Stanford CIS

What’s a Name Worth?: Experimental Tests of the Value of Attribution in Intellectual Property

By Christopher Sprigman on

Full article available from Boston University Law Review.

Despite considerable research suggesting that creators value attribution – that is, being named as the creator of a work – U.S. intellectual property (IP) law does not provide a right to attribution to the vast majority of creators. On the other side of the Atlantic, however, many European countries give creators, at least in their copyright laws, much stronger rights to attribution. At first blush it may seem that the U.S. has gotten it wrong, and the Europeans have made a better policy choice in providing to creators a right that they value. But for reasons we will explain in this Article, matters are much more complicated.

This Article reports a series of experiments that are the first to attempt to measure quantitatively the value of attribution to creators. In previous research, we have shown that creators of IP are subject to a “creativity effect” that results in their assigning substantially higher value to their works than neoclassical economic theory predicts. The first two experiments reported in this Article suggest a way that the creativity effect may be reduced: creators are willing to sacrifice significant economic payments in favor of receiving attribution for their work. The value to creators of attribution raises the question whether U.S. IP law should be restructured to provide attribution as a creator’s default right.

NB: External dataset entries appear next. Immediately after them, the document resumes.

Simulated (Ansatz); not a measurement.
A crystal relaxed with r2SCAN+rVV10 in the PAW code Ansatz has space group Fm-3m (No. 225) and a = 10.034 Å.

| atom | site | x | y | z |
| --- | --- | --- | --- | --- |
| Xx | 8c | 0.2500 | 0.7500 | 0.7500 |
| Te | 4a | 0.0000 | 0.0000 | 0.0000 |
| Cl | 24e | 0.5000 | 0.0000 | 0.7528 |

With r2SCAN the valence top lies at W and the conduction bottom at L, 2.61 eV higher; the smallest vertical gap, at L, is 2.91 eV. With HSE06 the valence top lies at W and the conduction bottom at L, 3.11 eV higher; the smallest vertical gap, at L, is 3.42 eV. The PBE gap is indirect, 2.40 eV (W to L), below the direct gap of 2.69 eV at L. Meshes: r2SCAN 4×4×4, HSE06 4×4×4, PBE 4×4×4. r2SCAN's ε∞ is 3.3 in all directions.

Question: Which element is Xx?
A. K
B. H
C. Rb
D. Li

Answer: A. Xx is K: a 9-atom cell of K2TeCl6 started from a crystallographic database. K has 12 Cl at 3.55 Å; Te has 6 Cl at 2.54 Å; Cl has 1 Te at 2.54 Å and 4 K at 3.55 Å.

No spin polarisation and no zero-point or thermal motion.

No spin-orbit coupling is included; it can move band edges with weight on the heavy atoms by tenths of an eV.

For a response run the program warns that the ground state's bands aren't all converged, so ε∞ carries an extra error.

The third and most important experiment reported here casts doubt on the value of giving creators such a default right, because creators value attribution differently depending on whether the legal rule gives it to them as an initial entitlement or not. When creators are given a right to attribution as a default, they value credit four times higher than when attribution is not the default option. Our findings make clear that creators value attribution, and that the prospect of obtaining it can lead to a more efficient level of transacting. At the same time, paradoxically, our findings suggest that we should exercise caution before we restructure U.S. law, which provides no right to attribution for the vast majority of creators. Indeed, it is possible, under conditions that we will describe, that providing creators with a default right to attribution will result in less efficient transacting.

Finally, our findings have implications for property theory which are broader than IP law or attribution rights. Our third experiment suggests that a party who enjoys a default legal right as part of her initial complement of rights will tend to treat that legal right in a fashion similar to any other form of initial entitlement, and overvalue it relative to what neoclassical theory would predict. This suggests a principle regarding how to efficiently structure default rules in any setting. All other factors being equal, an efficiently structured default rule will locate the initial legal entitlement in the party who is either less likely to overvalue the entitlement, or, if overvaluation seems inevitable regardless of where the initial entitlement is placed, is likely to overvalue it less.